County focuses on delivering services, 'one-stop shopping' approach for citizens
Changes in the way Hubbard County delivers service to taxpayers was the focus of a three-pronged discussion Wednesday at the county board meeting.
It began with a request by Dep. Auditor Sandy Rittgers to insert an informational pamphlet into tax statements that will be mailed out next month.
At a cost of $500-600, commissioners debated if that was the best way to disseminate information since the Minnesota Legislature made sweeping changes to property tax laws this summer.
Rittgers reasoned the information might help taxpayers understand the new Market Value Exclusion system, which replaces the old Homestead Credits and will result in tax hikes for most property owners.
Otherwise angry taxpayers could take their frustration out on the county when the tax statements are mailed out.
"I'd rather take the beating than take the $500 from a department scrounging to get by," commissioner Lyle Robinson said. "If we spend the $500 we have to take it from someplace else."
Tight budget constraints on county departments mean no un-budgeted expenditures will go unscrutinized. The information sheets were not budgeted as an expense.
"I have mixed feelings as to whether we should include it or not," Assessor Bob Hansen said. "I think we're going to have to spend a lot of time on the phone explaining it."
And that prompted a discussion of the role of government employees.
"Maybe it's a good thing they call and ask," Robinson said of taxpayer questions.
But many uncertainties still exist as to the impact the new law will have on property taxpayers, depending on the taxing authorities they contribute to, numerous other exclusions and other factors.
"We can't tell people your taxes are gonna go up X number of dollars because of this," commissioner Cal Johannsen worried.
Ultimately the board, on commissioner Dick Devine's motion, voted 4-1 to approve the enclosures.
"It could save us $500 of time" explaining it, he reasoned.
"The more information we get to them the better," board chair Greg Larson agreed.
The board also debated whether to allow Rittgers and staff to incur overtime.
Auditor/Treasurer Pam Heeren is serving a 20-workday suspension, which is spread over 30 days, for a personnel matter.
Rittgers said the office has numerous deadlines to meet and with a key employee gone, "certain things are going to take time."
Commissioners grudgingly approved her request, but warned her to get the work done without overtime. It is tax collection time, the offices are converting to new software, there are new staffers in the Treasurer's office and Rittgers said meeting all the necessary deadlines without incurring overtime could be a tall order.

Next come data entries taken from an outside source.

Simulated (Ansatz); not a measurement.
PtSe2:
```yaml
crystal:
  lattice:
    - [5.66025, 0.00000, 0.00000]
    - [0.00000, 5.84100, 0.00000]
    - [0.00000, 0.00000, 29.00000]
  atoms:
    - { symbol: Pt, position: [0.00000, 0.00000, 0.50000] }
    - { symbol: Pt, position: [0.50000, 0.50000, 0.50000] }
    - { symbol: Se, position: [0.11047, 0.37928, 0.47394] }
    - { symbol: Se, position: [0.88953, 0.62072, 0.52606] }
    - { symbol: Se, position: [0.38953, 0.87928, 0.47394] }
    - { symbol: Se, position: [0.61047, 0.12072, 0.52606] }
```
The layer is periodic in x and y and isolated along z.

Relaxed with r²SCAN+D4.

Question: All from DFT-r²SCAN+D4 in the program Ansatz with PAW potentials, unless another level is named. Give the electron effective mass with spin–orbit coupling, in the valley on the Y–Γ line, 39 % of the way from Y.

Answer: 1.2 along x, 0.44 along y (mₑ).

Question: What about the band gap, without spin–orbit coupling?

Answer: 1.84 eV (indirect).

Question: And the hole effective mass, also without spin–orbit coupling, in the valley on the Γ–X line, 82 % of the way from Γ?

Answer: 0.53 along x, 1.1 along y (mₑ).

Commissioners have long been concerned about practices in the Auditor/Treasurer's office that may violate labor laws.
"If an employee comes in 15 minutes early then have them leave 15 minutes early," Robinson instructed Rittgers. "We have to change the mindset that we have to work overtime if one person is gone."
That prompted a discussion of realigning key services to a "one-stop shopping" service where people could pay their taxes, record a deed or get a passport all at the same counter.
The state stopped allowing county offices that handle issuance of certain records to also issue passports because of the potential for identity fraud.
"It's a crime to have to leave this county to get a passport," Robinson noted.
Coordinator Debbie Thompson said some counties are going to a "government services counter" approach that would streamline operations and make it simpler for citizens to do business by sharing personnel.
The county has been re-thinking personnel for a couple years as space needs for all the employees grow and change.
Having a main floor supervisor that would evaluate all service employees would eliminate the need for separate department heads, which could then concentrate on their area of expertise and not management, the board suggested.
"Each department has to have some growth potential if the economy turns around," Robinson said.
Devine said it made sense to "have a person on the first floor to oversee traffic and move people around where they're needed."
That could entail rewriting job descriptions and cross-training.
The board had tentative plans to move the overcrowded Social Services Department above the jail at the Law Enforcement Center, but there was no plan on how to use the space that department vacates in the courthouse.
The board will hold a work session next Thursday, Oct. 13, at 1 p.m. to discuss its options.